Today's final report on Fonterra's base milk price calculation for the 2016/17 season was largely in line with its draft findings in August, and the commission said it was happy with Fonterra's commitment for greater disclosure, something it's been seeking as the sales channel becomes increasingly important to the cooperative. Fonterra agreed to release the cents per kilogram of milk solids of additional off-GDT sales in its milk price statement, the average full season GDT selling prices for each reference product, and definitions of 'standard packaging', 'specialised plant or technical resources', and 'standard product offerings' in its milk price manual. 

"We welcome Fonterra’s commitment to disclose additional information to support this," commissioner Stephen Gale said in a statement. "However, we will continue to monitor the effectiveness of these disclosures for interested parties."

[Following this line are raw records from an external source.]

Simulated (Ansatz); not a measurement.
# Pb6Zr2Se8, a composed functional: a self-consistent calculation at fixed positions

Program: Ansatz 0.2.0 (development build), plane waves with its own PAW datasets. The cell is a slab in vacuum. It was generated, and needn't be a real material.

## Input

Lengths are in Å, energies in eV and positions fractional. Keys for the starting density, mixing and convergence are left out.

However, the regulator's report was a qualified pass, in that while the calculation met the requirements of the Dairy Industry Restructuring Act, the commission couldn't be sure Fonterra's asset beta - a component used to set the weighted average cost of capital - satisfied the legislation and wants more information from the dairy company and its rivals. 

Each season the commission is required to review Fonterra's calculation of what it pays farmers for raw milk to ensure the world's biggest dairy exporter isn't abusing its legislated dominance. 

The asset beta is a bone of contention with milk processors because a lower beta leads to a higher price for what Fonterra pays its farmer shareholders to supply raw milk and ultimately what rivals pay to access that pool. Fonterra contends comparable businesses have a greater value-add component and aren't as exposed to commodity price risk as it and its suppliers are, which is why it's at odds with the regulator's estimate.

The commission said the difference between Fonterra's estimate and the average comparable companies was "material" and equal to about 5 cents per kgMS. 

"In order for us to be confident that the departure from the sample mean based on differences in systematic risk between the notional producer and the sample mean is justified, we need better information to inform the size of such an adjustment, such as on the extent to which the comparators pass on systematic risk in the way they set milk prices paid to farmers," the report said. 

Gale said the regulator wants more evidence "on the degree of risk sharing between processors and other participants, implicit in the costs of capital of listed dairy companies" before it can make a solid conclusion in future reviews.